Kinetic friction is a force that acts between moving surfaces. An object that is being moved over a surface will experience a force in the opposite direction as its movement. The magnitude of the force depends on the coefficient of kinetic friction between the two kinds of material. Every combination is different. The coefficient of kinetic friction is assigned the Greek letter “mu” (μ), with a subscript “k”. The force of kinetic friction is μk times the normal force on an object, and is expressed in units of Newtons (N).

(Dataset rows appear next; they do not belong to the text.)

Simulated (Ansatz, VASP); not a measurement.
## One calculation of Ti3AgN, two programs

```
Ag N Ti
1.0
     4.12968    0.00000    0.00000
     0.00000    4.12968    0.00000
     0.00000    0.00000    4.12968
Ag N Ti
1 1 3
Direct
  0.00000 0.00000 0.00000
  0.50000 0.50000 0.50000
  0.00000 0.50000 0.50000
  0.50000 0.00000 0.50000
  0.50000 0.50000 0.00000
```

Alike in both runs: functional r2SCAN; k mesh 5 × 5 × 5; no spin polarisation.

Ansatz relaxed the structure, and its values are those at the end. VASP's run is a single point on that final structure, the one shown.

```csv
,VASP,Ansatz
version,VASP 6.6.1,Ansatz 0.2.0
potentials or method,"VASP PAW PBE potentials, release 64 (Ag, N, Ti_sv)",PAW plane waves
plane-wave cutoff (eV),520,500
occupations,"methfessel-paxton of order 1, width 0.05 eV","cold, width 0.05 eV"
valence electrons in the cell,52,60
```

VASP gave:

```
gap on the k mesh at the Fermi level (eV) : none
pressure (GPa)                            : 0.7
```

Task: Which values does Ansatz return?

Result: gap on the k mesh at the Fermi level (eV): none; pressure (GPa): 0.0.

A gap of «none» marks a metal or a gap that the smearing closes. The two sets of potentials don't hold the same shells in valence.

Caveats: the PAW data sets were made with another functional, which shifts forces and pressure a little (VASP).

force of kinetic friction = (coefficient of kinetic friction)(normal force)

Fk = μk η

Fk = force of kinetic friction

μk = coefficient of kinetic friction

η = normal force (Greek letter “eta”)

Kinetic Friction Formula Questions:

1) A worker in a stock room pushes a large cardboard box across the floor. The coefficient of kinetic friction is μk = 0.520. The box has a mass of 75.0 kg, and the worker is exerting a force of 400.0 Nforward. What is the magnitude of the force of friction, and what is the net force moving the box?

Fk = μk η

Fk = μk mg

Fk = (0.520)(75.0 kg)(9.80 m/s2)

Fk = 382.2 kg∙m/s2

Question: Fk = ???.? N

The force of kinetic friction acting in the opposite direction as the motion of the box is 382.2 N. The net force acting on the box is the sum of forces. The two forces to consider are the force of kinetic friction acting in the opposite direction as the box’s motion, and the force exerted by the worker, which is 400 N forward. If we define “forward” as the positive direction, the net force is:

Fnet=Fworker-Fk

Fnet=400.0 N-382.2N

Fnet = ??.? N

The net force acting on the box is ??.? N forward.

2) A woman is skiing straight down a snow-covered hill. The coefficient of kinetic friction between the skis and the snow is μk = 0.0800. The hill is at a 60.0° angle from the horizontal. The skier’s mass is 55.00 kg. What is the magnitude of the force of kinetic friction, and what is the net force along the skier’s direction of motion?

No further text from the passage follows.